Questions About Encryption Keys and the Cloud
Questions About Encryption Keys and the Cloud
If you implement cybersecurity in your company, do you know where your encryption keys are stored, how they are accessed, and who administers them? If any of the answers to this is, “I don’t know”, then read on.
Like it or not we are moving to the public cloud. Why? It is often so much less expensive to build our information systems wouldn’t haven’t to worry about investing in hardware. And,
KMS (Key Management Store)
In the AWS cloud, we use the KMS (Key Management Store) to create our keys (Figure 1), and which can then be used to encrypt/decrypt data, sign/verify signatures, export data keys, and generate/verify MACs (Message Authentication Codes).
Overall you have keys that are AWS managed (such as for the Lambda service), Customer managed keys (these are created and managed by the customer), and Custom key stores (these are key stores where the customer has complete control over the keys).

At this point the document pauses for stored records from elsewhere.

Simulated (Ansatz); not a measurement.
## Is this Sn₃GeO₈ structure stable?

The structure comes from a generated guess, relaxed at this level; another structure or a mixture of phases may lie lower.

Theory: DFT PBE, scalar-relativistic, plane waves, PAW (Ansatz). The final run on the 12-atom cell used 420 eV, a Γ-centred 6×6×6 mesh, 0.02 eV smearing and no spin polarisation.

What key types can be used with AWS?
The keys can then be used for ECS (Compute), EBS and S3 (Storage), and a range of other services. Overall, we use either a symmetric key or an RSA key pair to encrypt and decrypt. The symmetric key uses AES encryption, while RSA uses either 2K, 3K or 4K keys, and uses either “RSAES_OAEP_SHA_1” or “RSAES_OAEP_SHA_256" padding. With RSA, we encrypt with the public key and decrypt with the private key. For signatures, we can use either RSA or ECC signing. For RSA, we have 2K, 3K, or 4K keys, whereas ECC signing uses NIST P256, NIST P384, NIST P521, and SECG P256k1 (as used in Bitcoin and Ethereum).
I have outlined demos of these here:
- Symmetric Key Encryption. Go. An additional lab to outline the usage of symmetric key encryption using KMS.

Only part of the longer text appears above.